Ruminations on holidays

Maybe Israel and America could help each other out a little here.

Israelis enjoy an Independence Day barbecue in Jerusalem’s Gan Sacher last year (photo credit: MARC ISRAEL SELLEM)
Israelis enjoy an Independence Day barbecue in Jerusalem’s Gan Sacher last year
(photo credit: MARC ISRAEL SELLEM)
Among the benefits of holding dual citizenship – Israeli and American – are two sets of holidays.
In particular, two Memorial Days. Two Independence Days.
Pleasant enough, the festivities. But beyond that... what? In truth, I’ve never cared for holidays, for the calendar dictating what I should think and feel, when I should think and feel it. Nor have I ever had much use for the American notion that a holiday isn’t a holiday unless the word “Sale” can be appended and Americans exercise their fundamental right to spend money they don’t have on stuff they don’t need.
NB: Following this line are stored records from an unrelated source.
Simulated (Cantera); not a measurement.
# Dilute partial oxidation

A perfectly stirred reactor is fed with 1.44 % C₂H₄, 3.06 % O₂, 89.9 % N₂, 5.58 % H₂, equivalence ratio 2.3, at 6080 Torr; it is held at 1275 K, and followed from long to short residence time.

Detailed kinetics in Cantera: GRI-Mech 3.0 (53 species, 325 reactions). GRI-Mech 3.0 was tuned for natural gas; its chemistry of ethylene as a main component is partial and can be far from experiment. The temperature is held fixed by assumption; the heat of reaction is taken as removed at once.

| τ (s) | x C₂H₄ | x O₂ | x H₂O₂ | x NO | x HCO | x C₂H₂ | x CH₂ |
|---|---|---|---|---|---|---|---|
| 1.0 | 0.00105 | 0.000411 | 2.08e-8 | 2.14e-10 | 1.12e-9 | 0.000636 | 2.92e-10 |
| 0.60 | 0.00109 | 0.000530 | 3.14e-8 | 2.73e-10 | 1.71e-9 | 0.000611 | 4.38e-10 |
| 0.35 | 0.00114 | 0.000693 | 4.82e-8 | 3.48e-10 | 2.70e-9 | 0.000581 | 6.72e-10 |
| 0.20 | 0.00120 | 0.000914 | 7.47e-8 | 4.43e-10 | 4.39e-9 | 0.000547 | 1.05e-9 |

Israeli holidays are not immune to such misapprehensions of meaning. Still, Israeli Memorial Day (known as Remembrance Day) and Independence Day are different from their American counterparts in some rather evocative ways.
Israel’s Remembrance Day seems oddly placed, a non-day off the day before Independence Day. This year, I watched the locals shopping frantically to prepare for Independence, a.k.a. National Grilled Meat, Day. Why not something more set apart, more somber? Perhaps because all that commemorated death and pain still reside in living memory. So too all the death and pain to come. Perhaps, rather than let it overwhelm, better to conduct the requisite ceremonies, then get on with the trivialities of preparing for a holiday that thousands upon thousands should be here to attend but aren’t.
America’s Memorial Day... pro forma.
Just as pro forma as the endless muttered saccharine litanies about how wonderful our men and women in uniform are.
Some thought given, perhaps, to those who died. Precious little thought about those who will. Why ruin the party? Independence Days are different. As a historian, I’ve long been fascinated by the process that makes a people a self-conscious nation: self-conscious enough to fight and die and then – sometimes – to create something new and worth having. Many years ago, I took up, every July 4, reading anew the American Declaration of Independence, to me the most brilliant political statement ever.
This year, for the first time, I read the Israeli Declaration. Also magnificent, in its way. But so utterly different.
The American Revolution, it has oft been noted, succeeded because it didn’t need to do all that much, beyond whupping the world’s strongest empire. There was no national established church to disestablish, no hereditary aristocracy to guillotine. Land was plentiful, (non-indentured) white mobility unimpeded.
Lots of things were possible, especially after the Brits left and other enemies proved less than permanent or fatal.
Still, this list of advantages doesn’t mean that the enterprise had to succeed.
It did so because of a melding of philosophies expressed in the Declaration with consummate clarity, then ratified in the Constitution.
The Declaration appeals to the natural reason of humanity, that all human beings have certain rights, enumerated and not.
Beyond this, the Declaration operates on two conflicting understandings of political life. One, known historically as the Radical Whig or Radical Republican (or Machiavellian or Hobbesian) holds that politics is about power, literally, the domination of some by others, and best you be real careful when dealing with those who would dominate you, no matter what their origin, present position or claims.
The other – call it the Lockean or perhaps the classical Greek – contends that politics, the creating and ordering of the public world, is something citizens do together. In the Constitution of 1787, the Founders created the machinery to balance these two outlooks, with no illusions about human perfectibility or the jerks to come.
The American Declaration talks to humanity about universal concerns.
The Israeli Declaration talks about the Jews: accomplishments, sufferings, aspirations.
It reads less like a political classic than a partisan press release. It’s not, for that reason, invalid. Far from it. But its interests do not extend much beyond itself.
Perhaps it could not have been otherwise; certainly, the founding accomplishment ranks among the most astonishing in history. And in one particular – why doesn’t anybody ever mention this? – the Israeli Declaration bespeaks a consummate sense of human justice and equality. On May 14-15, 1948, under both international law and usage then current, Israel could have declared every Arab within its borders as an enemy alien, subject to expulsion or worse.
Instead, the Declaration declared them citizens. Perhaps someday both sides will take that to heart.
In sum, America and Israel both spoke to the world. America spoke about humanity. Israel spoke about the Jews.
Israel still speaks almost entirely about Israel. Maybe it’s time to broaden the repertoire a bit.
America still presumes to speak to the world of universals, but more and more about America First. Specifically, about making America “great again” – whatever that means. Perhaps America, also, should speak a bit less about itself.
And maybe Israel and America could help each other out a little here.